Friday (1 Jun) - Strat-o-Matic Baseball and Sporting News Online
This weekend The Sporting News (TSN) plans to officially turn over it's online baseball simulation game to the Strat-o-Matic Game Company (SOM), the game that the TSN Online game was based on. TSN could no longer support the game (nor did they want to, apparently), despite a still solid base of fans paying $25 per team. On the other side of the transaction, SOM has been enjoying a bit of a renaissance as it attempts to hoist itself into the 21st century. SOM is taking over the online version of the game, with a lot of promises about all of the great new features being implemented. Knowing that the TSN employee who runs the game has already become an employee of SOM is a very good sign.
The TSN Online game was a passion of mine for several years, often played during breaks at work (with more than a few peeks during working hours as well). I haven't purchased a team in about three years. I'd like to support this new endeavor, and I am keen to try my hand at building a winning team against some really good competition once the new SOM site is up and operating.
The problem is that I currently have a tiff with SOM. It's a problem mostly of my own making, and perhaps I'm being unreasonable, but the issue galls me and I can't let it go.
First, remember that SOM baseball has been around since the 1960s. It started as a board game using paper cards to represent ball players. My 13 year old self fell in love with it in 1969. Eventually, SOM created a computer game version. The game and season data came on a 3.5" floppy disk. Remember those? The disk held a license key that authorized the use of that game/season. You HAD to have that disk whenever an installation was required. It was a pain. SOM was well behind in the computer revolution, so their next evolution was to shift to CD, while still using the license key approach, and while still putting only the annual game upgrade and a single season on that CD. Once they figured out it was cheaper to load ALL of their products on one CD, they jumped on that idea but still required the use of the floppy disk license key for installation. Players like me complained that we still had to hold on to all of our out-dated 3.5" disks and had to keep an old 3.5" drive around to use them.
SOM thought about that, and their solution was to take the license key off the disk and put it on a piece of paper, which they now called a product code. For products already purchased, we were required to MAIL ALL OF OUR FLOPPY DISKS to SOM, and they in turn would send us the unique product codes for them, a slip of paper for each product. The funny thing is that when I wanted to buy a new product, it was right there on my desk on a single disk, but SOM had to MAIL me my product code - that slip of paper, which cost me $2.50 for what SOM called postage and handling. I still have all the correspondence associated with that somewhat monumental effort, but the end result was that I got rid of the disks. Those slips of paper with the long string of letters and numbers were now treasures. Sadly, I didn't always treat them that way and over the years and several moves a few got misplaced. I paid for those mistakes by having to buy those products again. In some situations SOM graciously provided me a replacement product code, but for the most part I kicked myself and then paid up.

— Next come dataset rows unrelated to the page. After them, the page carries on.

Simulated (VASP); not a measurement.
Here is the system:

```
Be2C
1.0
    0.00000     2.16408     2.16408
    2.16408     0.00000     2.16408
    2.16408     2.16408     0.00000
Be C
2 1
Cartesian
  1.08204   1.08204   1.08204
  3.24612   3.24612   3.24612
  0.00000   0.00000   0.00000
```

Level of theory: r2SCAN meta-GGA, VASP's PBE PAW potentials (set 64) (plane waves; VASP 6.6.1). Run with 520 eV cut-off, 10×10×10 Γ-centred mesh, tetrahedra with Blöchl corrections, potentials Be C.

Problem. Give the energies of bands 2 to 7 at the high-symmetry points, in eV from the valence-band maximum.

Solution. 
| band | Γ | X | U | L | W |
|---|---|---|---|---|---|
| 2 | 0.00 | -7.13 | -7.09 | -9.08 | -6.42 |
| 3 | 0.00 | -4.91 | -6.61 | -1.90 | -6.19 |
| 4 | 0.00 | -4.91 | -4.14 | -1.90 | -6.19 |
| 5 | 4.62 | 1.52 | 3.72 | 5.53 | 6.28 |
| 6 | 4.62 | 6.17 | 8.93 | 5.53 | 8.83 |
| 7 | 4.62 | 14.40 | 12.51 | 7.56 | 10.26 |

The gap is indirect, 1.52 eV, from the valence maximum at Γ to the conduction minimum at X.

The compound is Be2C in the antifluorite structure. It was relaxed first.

After having to fork over those extra dollars a few times, I finally sat down at the computer and made a complete, thorough check of every product I'd bought from SOM, and matched it to the product code. That wasn't an insignificant effort. Each of my more than eighty team rosters and other products had to be installed on the computer and tested to see if the product code could be activated. If activation failed, the game would crash, and I'd have to restart it for the next test.
I made a stunning find. I had no product codes for the seasons 1996 through 2005. At first, I could not understand why. I know that I bought them, but I could not find the slips of paper verifying that I'd bought them, and without those codes I did not have access to those seasons. The reason I didn't have product codes for those years turned out to be a simple one. Those were the years when the annual computer game upgrade came on CD instead of floppy disk. I always bought the annual upgrade along with the latest season roster. For some reason, I stupidly didn't consider mailing in those CDs. I thought of them as "game disks." I never put two and two together; ie, that I couldn't get a product code for those season rosters unless I mailed in those CDs.
I never thought about that, though. Literally, for years it didn't matter. I had those seasons already installed with the key from the CDs and I could play those seasons - as long as I didn't have to re-install them. Which, of course, I eventually had to do when I finally replaced the drive they were on and tried to use those seasons.
Now, you may be thinking that I've thrown away those old CDs. Nope, I have every one. So it's only a matter of mailing in those CDs and getting product codes, right? No again. SOM's offer to replace floppy disks/CDs with a paper product code was in place for two years, but it expired in 2010.
I asked SOM if they could make an exception. After all, I've purchased more than a $1000 in SOM products over the years, and I'm a very, very loyal customer. In addition, they know that I purchased those teams. The answer was a curt No. The offer had expired. There were no exceptions.
With no product code I cannot use those seasons anymore. Buying them a second time would cost me over $200. It's certainly a lesson learned for me. But I'm stubborn, and SOM's intransigent position angers me. I'm working around those seasons right now. There are about a dozen other season rosters besides these contested ones that I want to buy in order to complete the set of more than a hundred years of baseball seasons.
Even more irritating is that SOM has finally entered the 21st century (ok, so maybe they've only dipped one toe into the water so far). Floppies and slips of paper are no longer needed. Product codes are maintained by SOM now, instead of by each individual, and installing a purchased product requires nothing more than access to the internet. SOM still won't authorize those lost seasons.
I refuse to buy another SOM product until SOM relents on this. That includes the new SOM Online game, which I dearly want to play. But I won't.
PS - SOM reported on Friday that TSN and SOM have delayed the release of SOM Online until "later in June."